Beads

 

The craft of making beads from different material is ancient and a large number of beads have been found from various sites belonging to the Indus valley civilization. The craftsmen of this civilization made beads out of wood, gold, silver, copper, clay and ivory. The discovery of a hoard of finished and semi-finished beads from various sites, during excavations, reveal that bead making was a popular form of industry at that time.

The Mughal rulers were great patrons of jewelry making. Bead necklaces of all sizes and shapes, made up of precious and semi-precious stones were a commonplace during the Mughal era.

Bead making got an impetus during the arrival of the Europeans to India, who demanded large amounts of transparent and semi-transparent beads. The British took beads made of semi precious stones from India during the 19th century.

The contemporary bead making craft tradition of India is vast and varied:

Beads are not only used for making necklaces and amulets etc but are also used in embroidery. The process of making beads is simple but time consuming. The material out of which beads are to be made is firstly chiseled to obtain a desired shape and size. Then a hole is drilled into the material, so that a string passes through it, to facilitate stringing of a number of beads together. However beads made from glass are created during the process of glass blowing itself.

 

India has the largest production base for glass beads. Banaras is the main center for the production of glass beads and is known for beads made from fused glass rods, while Purdilpur is famous for its black glass beads. Beads from Banaras are exported in large quantities.

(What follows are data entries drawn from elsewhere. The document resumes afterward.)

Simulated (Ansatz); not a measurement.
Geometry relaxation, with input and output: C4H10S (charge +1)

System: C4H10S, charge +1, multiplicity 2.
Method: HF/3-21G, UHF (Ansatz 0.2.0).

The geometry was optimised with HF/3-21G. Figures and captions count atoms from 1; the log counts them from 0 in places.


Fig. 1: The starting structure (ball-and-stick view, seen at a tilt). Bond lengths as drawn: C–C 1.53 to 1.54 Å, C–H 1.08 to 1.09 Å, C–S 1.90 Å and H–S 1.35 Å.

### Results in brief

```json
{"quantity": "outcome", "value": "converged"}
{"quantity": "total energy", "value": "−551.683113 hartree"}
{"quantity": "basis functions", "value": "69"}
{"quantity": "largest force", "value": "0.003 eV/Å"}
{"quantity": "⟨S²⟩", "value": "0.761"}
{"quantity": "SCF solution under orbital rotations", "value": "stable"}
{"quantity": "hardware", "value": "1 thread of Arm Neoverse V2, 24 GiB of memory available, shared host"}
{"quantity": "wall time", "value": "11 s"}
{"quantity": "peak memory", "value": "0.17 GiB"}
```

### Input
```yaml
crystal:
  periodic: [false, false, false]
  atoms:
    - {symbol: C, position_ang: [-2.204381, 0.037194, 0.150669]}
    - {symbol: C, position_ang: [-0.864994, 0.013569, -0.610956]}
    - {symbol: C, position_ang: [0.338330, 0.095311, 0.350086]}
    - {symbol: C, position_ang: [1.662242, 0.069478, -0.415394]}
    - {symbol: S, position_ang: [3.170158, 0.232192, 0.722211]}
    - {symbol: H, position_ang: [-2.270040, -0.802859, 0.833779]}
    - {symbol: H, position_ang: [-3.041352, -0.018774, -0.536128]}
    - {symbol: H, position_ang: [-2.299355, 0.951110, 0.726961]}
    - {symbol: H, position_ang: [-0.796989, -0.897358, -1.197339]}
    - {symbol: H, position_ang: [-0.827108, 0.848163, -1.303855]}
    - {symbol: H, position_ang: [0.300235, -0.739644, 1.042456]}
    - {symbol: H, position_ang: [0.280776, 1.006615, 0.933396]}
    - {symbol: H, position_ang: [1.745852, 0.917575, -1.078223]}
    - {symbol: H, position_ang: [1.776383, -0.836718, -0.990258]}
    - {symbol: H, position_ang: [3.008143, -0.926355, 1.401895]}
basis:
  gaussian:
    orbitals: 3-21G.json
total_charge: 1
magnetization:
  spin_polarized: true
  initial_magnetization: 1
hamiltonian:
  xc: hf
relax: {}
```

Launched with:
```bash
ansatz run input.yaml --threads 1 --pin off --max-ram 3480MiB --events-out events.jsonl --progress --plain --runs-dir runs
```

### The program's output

Mathura is also popular for its production of lovely glass and wooden beads, which are strung together in various combinations in Rudraksh necklaces (necklaces used in ceremonies to praise Lord Shiva, made with a type of dried seeds). Ferozabad produces fragile and lightweight glass beads.

Indian craftsmen have known the making of silver beads since ancient times. Karnal is known for hollow beads made out of silver. These days beads made out sterling silver is gaining popularity.

Mizoram is known for necklaces and amulets made out of amber beads. The beads used are quiet thick and heavy.

Fancy glass beads, colored glass beads and crafted metal beads are now becoming a part of the jewelry worn by urban women in India. Beads made from semi-precious stones continue to be popular in India. Beads come in an assortment of shapes and colors and at times they are carved also.